The pile support system is readily adaptable to support many and varied types of structures from apartments and office buildings to offshore drilling rigs and docking facilities and is widely used both here and abroad. However, as might be expected, there are problems connected with the techniques, one of the most pressing ones being the matter of pile length, as it is necessary to go further and further down into appropriate load supporting substrata. The answer to this would appear to be relatively simple-- use longer piles. Unfortunately, however, there are practical limitations on pile length imposed by transport problems, limitations on driving equipment, handling equipment, etc., all of which more or less fix the maximum length of any given pile.
The alternative route to increasing pile length to unmanageable proportions, is to adapt a range of pile lengths which can be readily handled and to subsequently join the individual lengths by some type of on-the-site effected connection means. This alternative has been explored in a number of ways.

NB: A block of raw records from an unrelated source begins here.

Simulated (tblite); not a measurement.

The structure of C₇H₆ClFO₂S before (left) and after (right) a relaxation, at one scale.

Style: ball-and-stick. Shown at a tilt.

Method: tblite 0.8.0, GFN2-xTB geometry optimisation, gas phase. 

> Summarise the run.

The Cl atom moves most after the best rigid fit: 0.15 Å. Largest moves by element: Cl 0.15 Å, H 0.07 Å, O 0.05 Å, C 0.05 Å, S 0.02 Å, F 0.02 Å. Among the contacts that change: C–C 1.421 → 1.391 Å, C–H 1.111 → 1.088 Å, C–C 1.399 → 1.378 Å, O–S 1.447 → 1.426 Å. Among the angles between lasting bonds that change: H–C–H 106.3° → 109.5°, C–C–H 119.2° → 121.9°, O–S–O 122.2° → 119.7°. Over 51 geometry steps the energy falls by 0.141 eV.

Possibly one of the most widely accepted alternatives for making long piles from individual pile sections by connection of the sections on site can be found in the "Brunspile" which is covered in U.S. Pat. No. 2,938,104. In this system, each individual pile section is fabricated of a cementitious material such as concrete in which are embedded spirally configured metal reinforcing rods and prestress tendons. The rods are given two spiral pitches, one throughout the length of the pile and a second more tightly coiled spiral adjacent each end of the cementitious body. The ends of the cementitious body, adjacent the tight spirals, are reduced to receive generally cylindrical ferrules thereover, which ferrules are subsequently inserted into a pile connector.
The pile connector is comprised of a cylindrical sleeve having a membrane area which bisects the sleeve through a plane lying approximately mid-way between the sleeve ends and normal to the sleeve axis. The membrane acts as an impact plate to transfer the impact shocks from the terminal end of one pile section through the ferrule to the membrane and thence through the ferrule on the end of the mating pile end through the body of the pile.
In order to lock the ferrules within the connector sleeve, the cylindrical wall of the connector is dimensioned so that the ferrules must be forced into the connector by axial impact applied to the pile section being connected.
Other types of pile connectors have also been devised though the so-called Brunspile has met with considerable commercial success. Such other proposals are best illustrated in U.S. Pat. Nos. 3,585,803 and 3,748,863, and 2,211,375, all of which involve the use of rather complicated structures. Another approach, particularly for steel piling, has been to simply weld the ends of the pile sections as driving proceeds. However, this method has a great number of disadvantages in that welding time runs for hours and during this period a lot of expensive equipment and labor is idled. Too, where the pile driving operation is being conducted "offshore" the difficulties of using this technique are almost insurmountable.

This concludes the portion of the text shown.